Re: [OPE-L] Che's Economics

From: Paul Cockshott (clyder@GN.APC.ORG)
Date: Sun May 06 2007 - 18:12:46 EDT


Alejandro Agafonow wrote:
>
> The drama of Che-Gevara and his followers was that they didn’t count 
> with the appropriate technology to abrogate the “law of value” in a 
> socialist economy; the technology to manage the huge apparatus of 
> labour time accounting. If Che were living today I think he would join 
> C&C alternative.
>
>
If Martinez is correct in his account of Guevara's economic thought, for 
instance in this passage:

"Guevara rejette ès le début le concept de la libre entreprise dans le 
secteur socialiste, qui est incarné par la capacité de l'individu 
économique soumis pour agir comme un producteur plus ou moins 
indépendant, depuis que

    '…dans les pays socialistes, l'entreprise possède un crédit de
    banque, acquiert de l'argent, produit avec l'argent qu'il reçoit,
    vend sa production et accorde ensuite à l’État une partie du
    bénéfice et une partie de ce bénéfice est préservée pour des besoins
    internes. La différence est que notre société ne vend pas, mais
    livre les produits et les ouvriers sont récompensés par l'État '
    (Che Guevara, la Conférence ' l'Économie et le Plan ' de
    l'Université Populaire, 1961. Traduit d'Espagnol.)

Dans le système de Guevara l'entreprise ne vend pas, car la 
marchandise-argent prend effet et dans la forme et dans le contenu 
seulement quand le produit est aliéné par un producteur indépendant ou 
le consommateur individuel. Guevara comprend la rétribution de l'ouvrier 
dans l'entreprise socialiste comme une opération, dans laquelle dans 
l'essence le travailleur socialiste établit un rapport d'employé 
employeur avec l'état socialiste, contournant l'entreprise. Nous croyons 
qu'il considère ce rapport du point de vue essentiel du rapport de 
travail, comme en réalité ce rapport doit inévitablement prendre la 
forme d'emploi via l'entreprise individuelle."

Then this does seem to be the same form of property relations that Allin 
and I were to advocate much later:

"In our model projects have labour budgets set by Planning; these 
control the
amount of resources that they can use. Although a project will not be 
allocated
resources in excess of its budget, this type of allocation is 
functionally different
from a monetary budget. It is not used to purchase resources. This can be
illustrated by considering labour inputs.

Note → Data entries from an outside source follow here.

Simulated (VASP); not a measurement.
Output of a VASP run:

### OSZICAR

Consider a project to run a local leisure centre. It is allocated an annual
budget of 20 person-years, along with the use of a suitable building. 
The centre’s
budget acts as a control on its use of resources. The project registers 
with the
planning authorities that half of this will go on staff and the rest on 
power,
equipment and maintenance. The leisure centre itself does not pay the people
who work on the project. The work these people do is deducted from the 
centre’s
budget, but unlike money it is not transferred into any other account, 
it is just
cancelled out. Similarly any use of material resources like sports 
equipment will
result in deductions from the budget, but nobody is ‘paid’ for the 
equipment,
since the resources and the project are all equally community property. 
Staff in
the centre are credited by the planning authority, not the leisure 
centre itself, for
the work they have done. Since the project is in no sense an economic 
subject
(i.e. a subject of property right), the issue of bankruptcy cannot 
arise. Planning
must, however, be at liberty to terminate particular projects if they 
are deemed
not to be cost-effective, just as a local education authority can close 
down a
school if the school rolls no longer justify keeping it open.

Decisions to close projects, if they are to be better than arbitrary, 
presuppose
the existence of a rational system of economic calculation. We have shown in
previous chapters that there are no fundamental problems in carrying out 
such
calculation without recourse to the market. At the same time such closures
must not cause unemployment. At the gross level unemployment is prevented
by balancing the national budget in terms of labour. As explained in 
chapter 7,
any shortfall in aggregate demand is compensated for by the marketing 
authority
marking down all consumer goods prices. This means that there is no 
possibility
of a fall in demand sparking off a recessionary spiral, which is a major 
cause
of unemployment in capitalist economies. But if generalised demand-deficient
unemployment is ruled out, this still leaves the problem of 
redeployment. If your
project is cancelled, the activity you were involved in has become 
redundant.
That does not mean that you have become redundant; you have the right to
expect society to protect your income and provide you with other work—but
how exactly should this right be secured?

We envisage a system in which people are directly employed by the community
rather than by companies or independent ‘enterprises’. It is always in the
interest of society that workers should be redeployed as quickly and 
efficiently
as possible when their previous work is no longer useful; by making 
‘society’ the
actual employer this interest is borne home."